Ableton Push is a software controller that was designed by Ableton and built by Akai Professional, makers of the popular Akai APC40, the best selling Ableton controller on DJDeals.com. Push has 64 velocity- and pressure-sensitive pads that are backlit with multi-colored RGB LEDs. There are also 11 touch sensitive endless encoders and one large ribbon controller. The basic idea of this controller is not only to give you complete control over Session View, but to make the entire process of writing and performing easier, more focused on hardware and less focused on your computer’s monitor.
The main grid of glowing pads on Push can be used in many different ways. One of the templates for Ableton Push breaks the grid up by dedicating the 16 pads to the bottom left as traditional trigger pads, the 16 pads next to them on the right are used for navigating Live, and all of the pads above them are used for controlling a multi-layer step sequencer. The pads are also used to launch and control clips, and they’re used for playing melodic instruments—think of the large square grid of buttons as a 64-note piano keyboard that you might find onboard a UFO. The designers at Ableton have taken a decade to decide what the ultimate controller for Ableton Live would be and it appears that they finally made up their minds and had it built. As a Live user myself, I can’t wait to check this thing out.
Even though there are so many illuminated pads and buttons on Push, and it has a generously sized LCD screen, the device is bus powered from a single USB port. A universal AC adapter is included, and when used, the lights and the display get brighter. Push is only a controller, there is no soundcard. It cannot be used as an audio interface. That’s not an issue, however, because most Live users who need an audio interface likely already have one.
Commenting on the launch, Ableton says: “Ableton Push provides direct, hands-on control of melody and harmony, beats, sounds and structure, powered by Ableton Live running on your computer.
“High-quality, dynamic pads, buttons, encoders and a display combined with an innovative workflow allow you to play and compose musical ideas without the need to look at or touch your computer, and more importantly, without interrupting the musical flow.”

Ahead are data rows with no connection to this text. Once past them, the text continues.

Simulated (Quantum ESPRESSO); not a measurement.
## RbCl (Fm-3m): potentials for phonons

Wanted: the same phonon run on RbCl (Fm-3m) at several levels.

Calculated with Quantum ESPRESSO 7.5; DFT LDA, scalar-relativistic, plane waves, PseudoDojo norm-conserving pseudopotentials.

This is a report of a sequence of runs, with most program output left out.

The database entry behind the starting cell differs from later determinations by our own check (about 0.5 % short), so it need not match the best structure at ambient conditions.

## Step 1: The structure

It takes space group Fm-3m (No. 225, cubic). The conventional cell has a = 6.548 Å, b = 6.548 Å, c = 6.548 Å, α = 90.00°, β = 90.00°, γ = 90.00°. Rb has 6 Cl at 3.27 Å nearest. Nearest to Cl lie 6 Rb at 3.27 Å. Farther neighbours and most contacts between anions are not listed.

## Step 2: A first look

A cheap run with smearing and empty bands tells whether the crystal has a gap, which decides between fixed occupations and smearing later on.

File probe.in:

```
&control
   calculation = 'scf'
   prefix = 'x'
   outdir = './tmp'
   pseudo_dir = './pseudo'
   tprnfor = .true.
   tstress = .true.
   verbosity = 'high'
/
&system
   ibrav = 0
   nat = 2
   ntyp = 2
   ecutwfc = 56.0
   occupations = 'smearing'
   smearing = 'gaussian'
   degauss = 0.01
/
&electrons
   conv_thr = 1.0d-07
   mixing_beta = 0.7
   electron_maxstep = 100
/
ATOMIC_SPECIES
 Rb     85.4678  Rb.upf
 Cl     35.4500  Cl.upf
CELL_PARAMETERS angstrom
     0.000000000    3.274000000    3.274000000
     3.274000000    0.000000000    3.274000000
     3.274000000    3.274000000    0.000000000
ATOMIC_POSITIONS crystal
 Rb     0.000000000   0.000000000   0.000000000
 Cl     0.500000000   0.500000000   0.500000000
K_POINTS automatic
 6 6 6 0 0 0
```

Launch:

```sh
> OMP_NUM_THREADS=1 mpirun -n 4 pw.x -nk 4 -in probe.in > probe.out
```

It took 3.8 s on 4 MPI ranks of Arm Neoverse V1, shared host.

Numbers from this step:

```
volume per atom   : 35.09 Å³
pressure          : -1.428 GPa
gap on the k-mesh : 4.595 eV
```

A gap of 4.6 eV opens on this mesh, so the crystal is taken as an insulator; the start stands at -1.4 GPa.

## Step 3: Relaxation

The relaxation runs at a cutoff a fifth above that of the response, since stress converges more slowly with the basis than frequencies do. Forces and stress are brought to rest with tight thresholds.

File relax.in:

Ableton Push was designed by Ableton and bears the company’s name, it was actually built by Akai, which already has a couple of Ableton-endorsed controllers in the shape of the APC40 and APC20 (Novation’s Launchpad also has Ableton backing). However, Push would seem to be a slightly different proposition: not just a controller, but a creative platform for writing songs. What’s more, with its ‘head down, don’t look at your monitor’ approach, comparisons will inevitably be made with Native Instruments Maschine.
Computer Music magazine editor Lee du-Caine, who was one of the first journalists to get hands-on with Push said: “Push looks like being an exceptionally well-rounded musical solution. Having had a go on Push at Ableton’s headquarters last week, I can tell you that it looks even better in the flesh, and it feels great too.The musicality of it is impressive – it’s more than just another beat machine.”
Push is a new instrument that solves an old problem: how to make a song from scratch. With hands-on control of melody and harmony, beats, sounds, and song structure, Push puts the fundamental elements of music making at your fingertips – and it fits in a backpack alongside your laptop.
Play and sequence beats. 64 pads give you multiple ways to make beats. Play, step sequence, and navigate your loop – all at the same time.
Play beats live with velocity-sensitive pads made by Akai Professional, and adjust sounds and kits while you play with eight touch-sensitive endless encoders. Hold a pad to repeat notes in time with your track while adjusting swing or the repeat divisions in real time.
Step sequence beats directly using the pads for precise control. Select any step and tweak timing and velocity individually for each cell. See velocity and accents for each step shown on the Push’s pads.
Select which bar of your loop you want to sequence or adjust the length of the loop.
A new way to play notes and chords. Play in every key using the same finger patterns. Move between keys at the touch of a button. Explore new harmonies and phrases across 64 velocity- and pressure-sensitive pads.
When playing instruments, Push’s pads “fold” a keyboard’s worth of notes to its 64 pads. Different pad colors show the key center, other notes that are in the key, and any notes you’ve already recorded. Push’s condensed pad layout means large intervals can be reached easily.